People forget how small Israel is. Its entire population is a little over 7 million - smaller than Lima, Peru. Its land area is about 8,000 square miles, smaller than New Jersey. By comparison, Jordan, its neighbor to the east, occupies 35,000 square miles; Egypt, to the west, covers 386,000 square miles.

There are more than 20 Arab states with a combined population of 325 million and more than 50 majority-Muslim states with a combined population of well over a billion. By contrast, Israel is the world’s only Jewish-majority state - and 20 percent of its population is Arab, most of them Muslim.

So why is so much attention - and firepower - focused on this tiny nation? Israel’s critics say it is because the Jewish state has deprived Palestinians of a homeland. But Jordan, situated on the three-quarters of historic Palestine lying east of the River Jordan, from which the country took its name when it was created in the 1920s, is populated, not surprisingly, mostly by Palestinians.
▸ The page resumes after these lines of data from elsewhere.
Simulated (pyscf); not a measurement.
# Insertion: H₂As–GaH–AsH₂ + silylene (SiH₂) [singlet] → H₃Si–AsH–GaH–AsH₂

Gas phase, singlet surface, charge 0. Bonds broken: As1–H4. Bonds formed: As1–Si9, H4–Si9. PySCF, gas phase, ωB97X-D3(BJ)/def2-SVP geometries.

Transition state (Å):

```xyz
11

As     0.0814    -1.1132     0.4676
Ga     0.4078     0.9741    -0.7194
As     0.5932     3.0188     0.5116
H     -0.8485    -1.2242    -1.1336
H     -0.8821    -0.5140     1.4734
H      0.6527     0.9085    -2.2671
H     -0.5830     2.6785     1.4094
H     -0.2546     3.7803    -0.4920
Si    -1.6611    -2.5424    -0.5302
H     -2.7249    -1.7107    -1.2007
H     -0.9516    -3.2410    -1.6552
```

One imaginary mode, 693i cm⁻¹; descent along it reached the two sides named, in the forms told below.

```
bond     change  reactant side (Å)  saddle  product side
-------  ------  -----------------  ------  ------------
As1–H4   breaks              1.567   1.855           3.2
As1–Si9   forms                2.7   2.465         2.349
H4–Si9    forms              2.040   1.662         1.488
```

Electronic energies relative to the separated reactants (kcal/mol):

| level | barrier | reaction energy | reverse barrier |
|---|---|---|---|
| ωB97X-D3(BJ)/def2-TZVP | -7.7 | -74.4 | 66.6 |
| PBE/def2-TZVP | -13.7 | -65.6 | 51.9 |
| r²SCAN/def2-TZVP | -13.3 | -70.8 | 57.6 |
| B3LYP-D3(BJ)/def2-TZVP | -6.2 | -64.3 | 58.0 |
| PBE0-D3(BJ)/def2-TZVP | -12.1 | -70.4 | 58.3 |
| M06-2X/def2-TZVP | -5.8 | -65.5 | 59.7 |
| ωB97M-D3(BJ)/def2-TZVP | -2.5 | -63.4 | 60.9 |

Palestinians also inhabit Gaza, from which Israel withdrew every settler four years ago. And, under various peace proposals, Israel has offered to remove its citizens from more than 90 percent of the West Bank, a territory occupied in 1967 at the end of a war with Egypt, from which it took Gaza, Jordan, from which it took the West Bank, and other Arab neighbors whose stated goal was Israel’s eradication.

Defenders of Israel argue that it is despised for different reasons, not least because it is an outpost of Western values in a region, the broader Middle East, engaged in a long-term project of religious and ethnic cleansing. One country after another has become inhospitable toward its minorities. As a result, Jews, Christians, Baha’i’s and Zoroastrians are among the minority groups that have been eliminated, decimated or compelled to flee to more tolerant corners of the world.

There also is the fact that, economically, Israel punches way above its weight. As Dan Senor and Saul Singer describe and document in “Start-Up Nation: The Story of Israel’s Economic Miracle,” the “greatest concentration of innovation and entrepreneurship in the world today” is found in the Jewish state: a higher percentage of GDP devoted to research and development than anywhere else in the world; more high-tech start-ups per capita than any other country; 80 times as much venture capital investment per capita as in China; more companies on NASDAQ than all of Europe combined.

What’s more, Mr. Senor and Mr. Singer believe the conventional and sometimes stereotypical explanations for this success - e.g., Jews work hard, Jews are smart - are either wrong or insufficient.

A key factor, they theorize, is that virtually all Israelis serve in the military where a specific set of skills and values are pounded into them. They learn, for example, “that you must complete your mission, but that the only way to do that is as a team. The battle cry is ‘After me’: there is no leadership without personal example and without inspiring your team to charge together and with you.” The Israeli military encourages a kind of entrepreneurship: the assumption of both responsibility and risk at a young age, coupled with on-the-job experience making life-and-death decisions.

In recent years, American military men and women have been facing and overcoming daunting challenges. Mr. Senor and Mr. Singer suggest that upon return to civilian life they should not “deemphasize their military experience when applying for jobs” and that employers should recognize the skills and habits that young Americans are now acquiring while fighting for their country.

That is not an argument in favor of war. But war has been both declared against us and thrust upon us. Those who believe otherwise indulge a dangerous delusion. What’s more, the inconvenient truth is that war, not peace, has been the norm throughout history. And reports of history’s death have been exaggerated.

Israel may be a “start-up nation,” but it also is an upstart nation. It defies the “international community” by daring to defend itself, and it prospers even while under attack. For much of the world, such behavior is unforgivable.

Clifford D. May is president of the Foundation for the Defense of Democracies, a policy institute focusing on terrorism.